Igor, This is a subject area that seems like it would be a good starter learning project and doable but really its not.
There are many problems that just are not suited to a young person at that age level of comprehension. Gaming graphics for example often requires understanding quaternion math, computer science, and hardware at a very low level (realtime processing where ms framerate processing counts).
Game design often also is multidisciplinary and requires knowledge of psychology, storytelling, music, and art.
Kids simply don't have the life experience, to put something together for this and have it turn out in a satisfying completed project.
Additionally, even when you are an expert, the experts don't play their own games most times. The vast majority of the fun and allure comes from the discovery of not knowing everything about the game and discovering it. This is why writing games for yourself is often doomed to failure.

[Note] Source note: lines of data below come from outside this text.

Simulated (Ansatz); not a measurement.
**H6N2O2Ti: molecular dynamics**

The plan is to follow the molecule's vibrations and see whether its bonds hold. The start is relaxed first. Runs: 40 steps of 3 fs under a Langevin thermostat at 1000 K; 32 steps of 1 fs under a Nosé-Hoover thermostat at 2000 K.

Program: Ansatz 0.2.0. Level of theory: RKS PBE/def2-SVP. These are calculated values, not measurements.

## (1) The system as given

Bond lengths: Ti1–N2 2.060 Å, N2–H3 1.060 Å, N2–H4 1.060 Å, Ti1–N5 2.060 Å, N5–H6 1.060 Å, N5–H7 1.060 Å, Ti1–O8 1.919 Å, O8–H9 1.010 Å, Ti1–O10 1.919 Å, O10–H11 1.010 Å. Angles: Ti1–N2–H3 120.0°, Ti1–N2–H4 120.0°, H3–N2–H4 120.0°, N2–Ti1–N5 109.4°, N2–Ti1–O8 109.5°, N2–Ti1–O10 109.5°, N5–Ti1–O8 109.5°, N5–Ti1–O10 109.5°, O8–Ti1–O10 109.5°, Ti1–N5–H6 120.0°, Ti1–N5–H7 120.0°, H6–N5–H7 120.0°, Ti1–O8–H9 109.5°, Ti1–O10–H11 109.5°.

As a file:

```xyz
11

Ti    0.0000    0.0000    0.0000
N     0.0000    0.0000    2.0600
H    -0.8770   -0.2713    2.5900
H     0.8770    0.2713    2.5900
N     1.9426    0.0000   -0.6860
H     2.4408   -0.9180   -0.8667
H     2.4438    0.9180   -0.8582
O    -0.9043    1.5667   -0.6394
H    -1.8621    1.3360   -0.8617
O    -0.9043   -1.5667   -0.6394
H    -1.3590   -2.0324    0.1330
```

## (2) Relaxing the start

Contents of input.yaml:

Additionally, most games today have subtle manipulations and embedded addiction triggers. These aren't things they can just pick up and use. As an example of this, Call of Duty and Battlefield (FPS), have headshot audio triggers that associate through pavlovian conditioning headshots ingame with the dopamine hit sound cha-ching.
The ability to control addiction is in a part of the brain that doesn't usually develop fully until your 20s, and this stuff is in most modern games. There is a framework called the Octalysis Framework, it provides common methods to embed dark patterns in a way people don't perceive. It is based on some earlier work based in thought reform (torture), and later psychology experiments identifying key drivers to enable manipulation. This is extremely subtle stuff similar to what Pixar & Disney do in their movies (i.e. the handsome guy is always the villain, the preacher is always crazy...lot more).
Robert Cialdini wrote a book covering some of this precursor material. The book is called Influence, and it lays out all our natural perceptual blindspots, and how to exploit them. These are blindspots not even grown adults will notice most of the time without training.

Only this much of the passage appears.